Two of the many more calls for Glass-Steagall emanating from Britain in the aftermath of the Barclays LIBOR scandal, invoke the model of Franklin Roosevelt, underscoring Lyndon LaRouche's contention that the endorsement of Glass-Steagall by the British financial elites is a message intended for him personally. In the first, Oxford physics Prof. Gerald Elliott, in a letter to the editor published in the Independent, suggests that Labour Party leader Ed Miliband announce that, as prime minister, he would at once bring in a British version of the Glass-Steagall Act. "When I lived in and worked in the U.S. in the 1960s, I could forget about runs on the bank, because the 1933 Roosevelt legislation ensured that the local bank where my salary resided could not speculate with my dollars," Elliott writes. "It also ensured that my local bank would have funds available to offer me a mortgage; it also had funds to support local industry." He notes that the bankers would not enjoy these restrictions on their "freedoms," and that Miliband would have to admit that Gordon Brown may have gotten it wrong, but "The prestige of Roosevelt is palpable and the history of the 70-plus years of financial stability after the Depression is compelling."

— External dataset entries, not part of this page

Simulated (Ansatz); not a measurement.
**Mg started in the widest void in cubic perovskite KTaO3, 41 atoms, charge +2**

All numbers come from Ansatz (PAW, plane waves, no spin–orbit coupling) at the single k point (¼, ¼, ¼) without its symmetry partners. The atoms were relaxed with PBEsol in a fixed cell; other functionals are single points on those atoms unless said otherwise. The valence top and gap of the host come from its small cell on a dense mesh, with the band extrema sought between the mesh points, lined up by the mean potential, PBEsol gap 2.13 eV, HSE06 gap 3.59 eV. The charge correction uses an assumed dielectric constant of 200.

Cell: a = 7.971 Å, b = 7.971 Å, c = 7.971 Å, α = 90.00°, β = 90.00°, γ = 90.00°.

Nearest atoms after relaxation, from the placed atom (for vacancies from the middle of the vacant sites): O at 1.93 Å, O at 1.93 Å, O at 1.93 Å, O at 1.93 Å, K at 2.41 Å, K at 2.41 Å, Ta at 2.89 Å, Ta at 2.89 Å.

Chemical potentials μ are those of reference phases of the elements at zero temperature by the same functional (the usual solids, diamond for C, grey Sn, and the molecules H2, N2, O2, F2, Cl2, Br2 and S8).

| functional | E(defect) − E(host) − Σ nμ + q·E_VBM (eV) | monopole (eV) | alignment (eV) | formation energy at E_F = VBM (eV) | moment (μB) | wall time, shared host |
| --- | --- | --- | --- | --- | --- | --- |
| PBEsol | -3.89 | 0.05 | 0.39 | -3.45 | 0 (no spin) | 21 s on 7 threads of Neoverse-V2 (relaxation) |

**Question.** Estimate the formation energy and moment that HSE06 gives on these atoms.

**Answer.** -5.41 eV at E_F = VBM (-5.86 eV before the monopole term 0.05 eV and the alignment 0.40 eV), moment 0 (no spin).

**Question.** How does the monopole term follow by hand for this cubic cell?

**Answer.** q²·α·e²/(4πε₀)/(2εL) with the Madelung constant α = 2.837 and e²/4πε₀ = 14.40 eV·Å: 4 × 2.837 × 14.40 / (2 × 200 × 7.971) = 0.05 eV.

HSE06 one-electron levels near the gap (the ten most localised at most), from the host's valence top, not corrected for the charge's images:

Equally interesting is the Daily Mail's Dominick Sandbrook's call for Glass-Steagall. Though couched in Tory nostalgia for the old Empire, he also invokes FDR as a "good model" to follow. "When he became U.S. President in 1933, the economy was in ruins and there seemed a genuine chance that an anti-capitalist demagogue might capture the imagination of the American people.
"Roosevelt's historic contribution was to rekindle ordinary people's faith in capitalism. As soon as he took office, he passed the Glass-Steagall Banking Act, limiting excessive bank speculation and effectively insuring most people's bank deposits. A year later, he set up the Securities and Exchange Commission (SEC) to end the culture of corporate abuses in the stock market.
"Not surprisingly, there were howls of outrage from Wall Street. But in the following decades, many of its excesses having been eliminated, Western capitalism boomed, allowing ordinary Americans to enjoy the new comforts of an affluent society."
Liam Halligan, in a July 7 column in the Daily Telegraph, doesn't invoke FDR, but does note that "Finally, a head of steam is building" for a proper division between investment and commercial banking, and proceeds to list the names of prominent bankers and economists who have joined the call for the Glass-Steagall reform of British banking. Among them are former Citigroup chairman John Reed; former Labour City Minister Lord Myners; Professor John Kay, "one of the U.K.'s few world-class academic economists, backs Glass-Steagall;" as does Terry Smith, "a City businessman with a well-deserved reputation for being proved right on the big financial issues"; and the late Sir Brian Pitman, "one of the legends of U.K. retail banking, used his last ever newspaper interview ... to make the case for Glass-Steagall."
Finally, Financial Times columnist Matthew Vincent, in a column posted on July 6, caustically takes down the investment bankers' arguments against Glass-Steagall. "'We will be less able to compete.' Good—competition has done nothing for customers. 'It will damage London as a financial center.' No, it won't—it will just make houses more affordable. 'We won't be able to attract the talent.' I'm sure you will, if you hang around the gates of Ford Open Prison long enough." Ford Open Prison, Wikipedia tells us, is notorious for easy escapes of violent criminals.